By Nick Touran, Ph.D., P.E., 2025-03-15 , Reading time: 2 minutes
Originally, ORNL designed the Aircraft Reactor Experiment as a sodium-cooled, beryllium oxide-moderated, solid UO₂ fueled reactor. At the very high power densities and temperatures required to propel aircraft with nuclear heat, however, they realized that there would be a serious positive temperature reactivity effect caused by the Xenon-135 neutron capture cross section. To operate in this condition, they’d need a fast-acting, super-reliable automated control system.
Instead, they decided to switch the design to tubes of stagnant, non-circulating fluoride molten salt fuel. The expansion of the fluid fuel would overcome the effect from Xenon (not to mention Xenon bubbling to the top), so the reactor would be stable at high power. The updated design incorporated these tubes into the already-ordered BeO moderator blocks.
Further analysis suggested that stagnant salt would have a radial temperature gradient of a few hundred degrees: the centerline temperature would be close to the boiling point of the fuel! So they switched it over to the circulating fluid fuel system that we now know as the world’s first molten salt reactor. They did keep the sodium cooling for the reflector.

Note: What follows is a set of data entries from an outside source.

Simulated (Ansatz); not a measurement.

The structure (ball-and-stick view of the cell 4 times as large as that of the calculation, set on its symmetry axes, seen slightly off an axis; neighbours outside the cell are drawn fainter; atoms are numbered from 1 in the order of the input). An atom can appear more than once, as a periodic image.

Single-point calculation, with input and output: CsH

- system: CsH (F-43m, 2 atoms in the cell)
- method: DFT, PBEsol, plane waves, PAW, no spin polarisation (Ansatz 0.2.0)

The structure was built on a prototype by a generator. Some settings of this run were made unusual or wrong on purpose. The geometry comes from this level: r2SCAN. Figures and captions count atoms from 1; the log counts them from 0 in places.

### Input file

So it was molten salt and sodium cooled, both of which transferred heat to helium, which then went to water. Talk about advanced! It operated for 4 days and leaked a lot of fission products, but overall we learned a ton and progressed our ability to run interesting reactors.
I had to think a little about the xenon-related positive temperature coefficient of reactivity thing for a sec. After plotting these thermal neutron energy distributions vs. average temperature and the cross section, you can clearly see the issue:
At high power density there is a lot of xenon during operation, and at high temperature, the hot tail of the thermal neutrons starts falling off this cliff-edge cross section. If temperature increases in that condition, more neutrons move to the right, significantly reducing the number of them that get absorbed in Xe, and therefore increasing overall reactivity. Crazy!
This effect can be seen in HTGRs where the temperature coefficient is less negative when Xenon builds up, but it doesn’t generally become net positive and typical HTGR power densities.